Tuesday, December 14, 2010

New Movie Review: Fair Game

I’m apolitical. A lot of things led me to that life choice, but most significantly, I found that I just couldn’t force myself to care anymore. Politics has a funny way of letting you down. One man can’t make a difference, and any difference a group makes is just a drop at the bottom of the bucket on the floor of the Pacific.

But, let’s just say I’m apolitical, and it takes a lot to make me angry anymore. It takes a lot to get me riled up about anything in the realm of politics. It takes something extraordinary to make me mad.

Fair Game made me mad.

Naomi Watts plays Valerie Plame, a CIA operative outed by an official at the White House in retaliation for her husband’s claim that President Bush lied about the possibility of a nuclear Iraq. Sean Penn plays her husband, Joe Wilson.

Wilson is a man who knows what is right and does it. It takes Plame a little longer. The movie follows the couple as they withstand death threats, cries of liar and un-American, and professional and personal blackballing.

I will not, however, go into the plot any more than that. If you were alive at the time and cared at all, then you know more about the whole affair than I could tell you in a movie synopsis.

So, let me tell you what made me mad.

1) Personally, I do not believe that Iraq ever had weapons nor was the country ever a threat to the United States, least of all an imminent threat that required pre-emptive action. That belief does not matter. We’re in Iraq, and we’re there to stay for the foreseeable future.

2) This movie does not care whether or not President Bush lied or the administration lied or the whole government lied. It is about two government employees who saw the facts and saw what they perceived to be lies. Plame and Wilson are not anti-Americans.

3) If this movie is not about WMDs and is not about the President, then what is it about? It is about a culture in which intelligent public discourse is dead and the talking points that replaced it are pathetic.

I came of age during the time this film is set: 2001-2003. I watched the President address the nation and congress. I watched the bombs fall on Iraq. I watched those who questioned the official stance get dragged through the mud. And, I watched it all on a 19-inch color screen.

You can’t blame the government for wanting to stay the government any more than you can blame a puppy for messing on the rug. It’s what it does. If the government’s best way to stay in power is to promote a war, it will do what it must.

The rest of us should have known better, and some of us are paid to know better. I mean the journalists. I mean those whose jobs rely on truth and information.

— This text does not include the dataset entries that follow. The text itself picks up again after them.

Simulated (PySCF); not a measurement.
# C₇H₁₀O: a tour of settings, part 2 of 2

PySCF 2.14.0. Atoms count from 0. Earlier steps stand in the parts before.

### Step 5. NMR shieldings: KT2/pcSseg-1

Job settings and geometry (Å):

A journalist is a watchdog. That’s why the best don’t get invited to parties. People shouldn’t like journalists, and for the most part, they don’t. But, they should damn well trust them. The job of the journalist is not to tow the line but to see where the line leads and report it.

I try to avoid using my personal life when reviewing movies. I love the craft of film and try to review movies that are well made with good stories. If you want to know if this movie is well made, then I can tell you that it is. Watts and Penn are magnificent. Doug Liman’s direction serves the story by staying out of the way. The editing is clear, concise, and breakneck.

Does it tell a good story? You bet. Is it a story that I am happy to see? No. Is it important? Without a doubt. I do my best to leave my heart at home and watch movies with my head, but if a film can penetrate my chest like this one did, it will still find a heart. This movie is personal to me.

On Thursday this week, I will graduate from college with a degree in journalism. What does that degree mean? If we allow the discussion in this country to move away from what matters and toward what is popular, toward what people agree on, then my degree is not worth the paper on which it is printed.

Yeah, that makes me angry.

See it: absolutely.

1 comment:

MichaelLeydon said...

Excellent and interesting post. Anger and insight are the foundations of great creative careers. You prefer using your power of intellect in your reviews but willingly include your heart when it is touched. A sure sign of a competent and well-grounded individual. I don't know what your degree is worth but you are certain to excel in your endeavors. Congratulations on your degree but even more on your discovery of the power of righteous anger.